Combining these efforts internally, we have some internal repro apps we're picking back up today, and I'll keep this updated as we learn more. I know this is a painful one, and really appreciate the patience as we get closer to what's causing this!

5 Likes

Hey everyone - We're working on sending out a fix this afternoon that should strip those really large arrays of nulls from the app templates whenever the app is next loaded. Still working on how those are getting set in the first place, but this should resolve the various loading/performance issues affected apps suddenly started seeing. Once you see version 3.176 in the help menu, the fix should be included.

Like I mentioned, there are likely several disparate issues being reported here, so I'm sure this won't resolve everything in the thread. But I confirmed with a query of the current ~100 affected apps in our entire DB that most folks posting here are included in that list. If you still see anything off, I'd confirm the app's JSON export is mostly made up of those null values. If not, something else is going on for which we should start a separate thread :pray:

2 Likes

Hey @Filip_Lipinski @dnursten @FBCRandy @chadk35 @jadetools @Nathan_Hall @Matt_Reilly @wyatt.richartz I'm following up to let you all know that version 3.176 is live. This version includes an app migration to remove the large volume of null values that were injected into your App Templates. Once you open your impacted apps in the editor on version 3.176, the erroneous null values should be removed resolving the resulting performance issues.

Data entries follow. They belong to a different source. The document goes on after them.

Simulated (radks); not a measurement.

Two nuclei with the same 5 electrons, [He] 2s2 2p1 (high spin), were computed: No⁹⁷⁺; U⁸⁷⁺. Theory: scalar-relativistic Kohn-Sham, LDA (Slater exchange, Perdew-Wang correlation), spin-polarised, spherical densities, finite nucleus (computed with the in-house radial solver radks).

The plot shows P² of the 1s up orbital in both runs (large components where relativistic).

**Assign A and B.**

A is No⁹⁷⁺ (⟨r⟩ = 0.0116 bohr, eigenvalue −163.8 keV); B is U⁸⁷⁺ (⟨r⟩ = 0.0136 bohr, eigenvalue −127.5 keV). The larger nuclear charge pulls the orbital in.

If any of you continue to see performance issues with your apps after opening them from the editor on version 3.176, please download and inspect the app JSON for an extremely large array of null values. On the off chance you continue to see these null values, please follow up here with the UUID for your app. If you do not see these null values, please create a new post describing your issue with as much detail as possibleβ€”thanks!

Our engineering team is still investigating the root cause. In the meantime, they've identified some safeguards to prevent the issue from reoccurring and are working to implement those ASAP.

2 Likes

Hi,
I'm having the same issue here.

How can it get updated to 3.176 or 178?

Hi all, Unfortunately due to a separate issue, we've had to temporarily revert the cloud version back to 3.174. Our engineers are working diligently on a fix and we'll update you all here as soon as Cloud is once more updated to a version that includes the above mentioned app migration.

@km_hads I've checked out your application and you appear to be experiencing a separate issue. I followed up with recommendations in your initial post!

Should those of us with previous issues that you've fixed avoid editing until that is released?

Hi Everett

What is the update here? I am still on 3.174 and it is breaking any App that I try to edit.

You can still edit, and if the apps were loaded (by either an editor or an end user) they should still be fine. However, while we're on 3.174 which doesn't have the fix, they could feasibly get in that state again.

And if they do while we work on the other issue (realistically the team needed for the fix is US West), just to unblock you can try manually setting/unsetting some allowed groups in the app's queries to clear it out. Or you can export, manually remove most of the null values from the file, and reimport in the editor. And here's a bash one-liner that should clean up an export and save it into a new file in case that's easier.

sed 's/null,null,null,null,null,null,null,null,//g' export.json > stripped.json

Hi Justin, I can confirm that this fix works. Thank you :pray:

4 Likes

Hey everyone :wave: Wanted to loop back now that we have the initial fix deployed, and the root cause identified with a fix for it en route.

We've been working on a pretty large migration on what we use to store each app save state in the DB. There was a subtle and overall pretty rare, feature-flagged bug that seems to have only affected the allowedGroupIds query setting when a single group was specified. Instead of storing an array like [groupId] as expected, [null,null,...,null] of size groupId was stored.

So when the internal group ID in our DB was something like 5000000, these saves grew to be incredibly large with millions of these values, and in turn caused several downstream issues for apps with such a configuration (e.g. saving, loading, deploying source control).

We really appreciate you all flagging as well as your patience as we worked through this one, and will be having some postmortems internally on what went wrong and how we can prevent these kinds of issues in the future! :pray:

2 Likes